Was Sue Akers in contempt at the Leveson Inquiry?

Posted: March 13, 2012 at 4:16 pm

by David Banks

The testimony by the Met’s Deputy Assistant Commissioner, Sue Akers, at the Leveson inquiry raises two questions – was she in contempt and if she was, can journalists facing possible trials expect a fair hearing?

One does not necessarily follow from the other if we look at past cases. Just because a journalist published something which caused a substantial risk of serious prejudice, that did not mean that the trial affected was abandoned.

Sometimes cases have been relocated, or delayed, but the courts have only very rarely accepted that prejudicial material in the media has rendered a fair trial impossible and therefore dropped the case entirely.

One only has to think of some of the high-profile cases in recent years to realise just what judges feel jurors are capable of ignoring when they come to weigh up the evidence in the case. Rose West, Harold Shipman, Huntley and Carr – all cases that were accompanied with reporting beforehand that played fast and loose with the laws of contempt, yet when it came to trial, not only were there no prosecutions of papers, the trials went ahead as if nothing had happened.

Even when a trial is brought to a shuddering halt by prejudicial publicity, it does not follow that the defendant can never have a fair trial. The case of footballers Lee Bowyer and Jonathan Woodgate for example – derailed by the Sunday Mirror running an interview with the victim’s father as the jury were deliberating, but heard in another court at a later date rather than being abandoned altogether.

This view of the robust juror, capable of ignoring prejudicial newspaper material, goes back a long way. In the trial of the Kray twins, the judge said that jurors have got the press weighed up, and the effect of a trial meant they would set aside what they had read before and focus on the evidence alone.

Of course, at the time of the reign of the Kray twins there was less media out there to influence a juror. However, it could be argued that the multiplicity of outlets now dilutes the effect of an offending article in any one publication.

Then there is the question of whether Sue Akers testimony actually amounted to serious prejudice. She talked of a network of corrupt contacts that NI journalists had fostered at the Met. Any prosecution for this will have to show times, places and people who have been corrupted and exactly how that happened, beyond reasonable doubt.

For this to amount to a contempt, what Akers said would have to amount to a substantial risk that any juror at any subsequent trial would be incapable of viewing the evidence fairly and, because of what she said, would have been seriously prejudiced in their view of any evidence. I am not sure that what she said could be said to have that effect.
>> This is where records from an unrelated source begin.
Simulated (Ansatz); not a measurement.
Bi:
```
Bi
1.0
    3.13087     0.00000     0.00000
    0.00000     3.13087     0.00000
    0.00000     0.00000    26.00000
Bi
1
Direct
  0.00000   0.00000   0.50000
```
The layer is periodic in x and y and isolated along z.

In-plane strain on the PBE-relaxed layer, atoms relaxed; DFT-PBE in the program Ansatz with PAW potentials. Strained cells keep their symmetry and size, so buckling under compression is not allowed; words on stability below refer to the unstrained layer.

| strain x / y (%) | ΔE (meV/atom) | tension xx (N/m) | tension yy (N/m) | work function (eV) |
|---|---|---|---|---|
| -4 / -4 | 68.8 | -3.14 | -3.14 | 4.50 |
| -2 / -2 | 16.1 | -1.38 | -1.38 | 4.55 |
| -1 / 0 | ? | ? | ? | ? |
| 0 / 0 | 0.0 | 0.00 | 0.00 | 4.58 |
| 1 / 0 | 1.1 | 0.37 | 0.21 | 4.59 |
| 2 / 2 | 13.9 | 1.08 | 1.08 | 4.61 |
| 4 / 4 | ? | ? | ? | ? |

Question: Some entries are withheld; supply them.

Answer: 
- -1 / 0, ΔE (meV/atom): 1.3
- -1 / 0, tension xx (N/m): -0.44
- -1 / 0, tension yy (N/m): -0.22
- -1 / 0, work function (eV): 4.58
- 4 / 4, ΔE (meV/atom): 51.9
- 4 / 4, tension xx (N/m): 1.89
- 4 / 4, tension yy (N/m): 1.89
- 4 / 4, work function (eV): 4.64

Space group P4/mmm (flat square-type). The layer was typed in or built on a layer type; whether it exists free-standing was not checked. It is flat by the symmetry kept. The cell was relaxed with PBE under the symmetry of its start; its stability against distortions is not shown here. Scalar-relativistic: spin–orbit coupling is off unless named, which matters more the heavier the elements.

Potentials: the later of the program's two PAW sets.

Of course then there is the cumulative effect of all the testimony to consider. That one piece of testimony at Leveson does not amount to a substantial risk of serious prejudice, but the body of evidence taken together does. This was one of the grounds for the quashing of the conviction of the Michelle and Lisa Taylor, jailed for the murder of Alison Shaughnessy in 1992.

It does not take a particularly well-developed sense of irony to raise an eyebrow at tabloid journalists using arguments about contempt of court first raised in cases their papers were guilty of prejudicing.

They are suggesting that their characters have been traduced in the way that, say Chris Jefferies was by the same papers when he was arrested, but later released without charge, during the investigation into the murder of Joanna Yeates.

The present situation and previous contempts do not equate. The level of detail, prejudicial material and circumstance, are not there in the reporting of Operation Weeting and Operation Elveden.

One hesitates in second guessing an Attorney General like Dominic Grieve who has been so aggressive in prosecuting contempt cases, but in these cases I do not believe the test for contempt has been satisfied… just yet.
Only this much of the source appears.